Telefonica posted profit of 2.369 billion euros in 2016, up 3.8% from the 616 million euros registered in 2015. Last year’s figure reflected non-recurrent items, mainly a 1.290 billion euros charge in the fourth quarter related to restructuring costs.
According to a report filed with the Stock Market Regulator (CNMV), Telefónica said that excluding the impact of these non-recurrent items, profits rose 4.8% to 4.038 billion euros year-on-year.
Group revenues fell 5.2% to 52.036 billion euros in 2016 from 54.916 billion in 2015. But, in organic terms, revenues rose 1.3%.

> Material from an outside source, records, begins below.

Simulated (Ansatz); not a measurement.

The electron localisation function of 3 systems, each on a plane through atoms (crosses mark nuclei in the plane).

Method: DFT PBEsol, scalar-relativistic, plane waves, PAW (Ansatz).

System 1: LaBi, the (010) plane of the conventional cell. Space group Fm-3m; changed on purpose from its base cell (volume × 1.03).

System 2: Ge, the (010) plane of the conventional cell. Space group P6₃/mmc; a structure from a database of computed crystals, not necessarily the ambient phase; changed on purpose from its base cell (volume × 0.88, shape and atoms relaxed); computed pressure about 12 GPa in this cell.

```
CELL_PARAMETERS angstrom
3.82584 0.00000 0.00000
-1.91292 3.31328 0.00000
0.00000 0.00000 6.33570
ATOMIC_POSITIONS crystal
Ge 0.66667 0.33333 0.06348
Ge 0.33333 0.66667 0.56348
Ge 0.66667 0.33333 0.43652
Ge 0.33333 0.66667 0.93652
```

Annual cash flow increased 24.4% to 4.370 billion euros in 2016, thanks to improvements in the group’s business lines and despite its investment efforts. Net financial debt stood at 48.595 billion euros at end-2016, down 1.2% from a year ago, after falling 998 million euros in the fourth quarter.
Executive chairman, José María Álvarez-Pallete, highlighted that the 2016 results strengthen the company’s “sustainable growth,” after growth rates in its main operating variables accelerated in the fourth quarter.
Álvarez-Pallete also flagged the sharp acceleration in cash generation for the year as a whole, as well as the long-term financing obtained which “speed up the deleveraging process and strengthen the financial structure.”
“For 2017, we expect similar performances from our businesses; stability in those revenues affected by greater regulatory effects, particularly in European markets, an increase in the OIBDA margin and less intense capex,” he added.
Telefónica also confirmed its 2016 dividend, the second part of which (0,20 euros/share in cash) will be paid in the second quarter of 2017; it also confirmed the 2017 payment – 0,40 euros/share in cash – which it will distribute in the fourth quarter of 2017 (0,20 euros/share) and in the second quarter of 2018 (0,20 euros/share).
Bankinter analysts describe Telefónica’s 2016 results as mixed, with a decline in revenues (and so a failure to comply with its target of growing +4% yr-on-yr) and net attributable profit, but with “a very good OIBDA performance.”
That said, the analysts note that this point is affected “by a favourable comparison with the 2015 figures, which were dragged down by different negative one-off items. But they only managed to beat estimates as far as revenues are concerned.”
A breakdown of the figures shows the good performance in both Spain and Brazil in terms of revenues (+2.5% and +0.3% respectively) and OIBDA (+91.2% in Spain due to the absence of negative one-off items and +3.9% in Brazil). “The good performance from Brazil has been largely driven by the real’s appreciation over the year. However, Germany and the UK remain very weak, while Latin America continues to be the group’s weakest region,” Bankinter analysts add.
Net debt was 48.595 billion euros at end-2016, bringing the net financial debt/OIBDA ratio to 3,2x (vs 4,3x at end-2015). “It’s a slight decline, but a positive one. And this will also fall further with the sale of 40% of Telxius (which is not included yet in these figures and could bring the ratio closer to 3,1x).”
Bankinter believes the objectives for 2017 are “modest”: stable revenues compared with 2016, +1% in the OIBDA margin and Capex/sales excluding spectrum of 16%.
In conclusion, “figures without any major novelties, which confirm the trends seen throughout the year,” Bankinter says.
Telefonica’s share price rose 3% in early trade, boosted by its 2016 results, particularly the decline in net debt.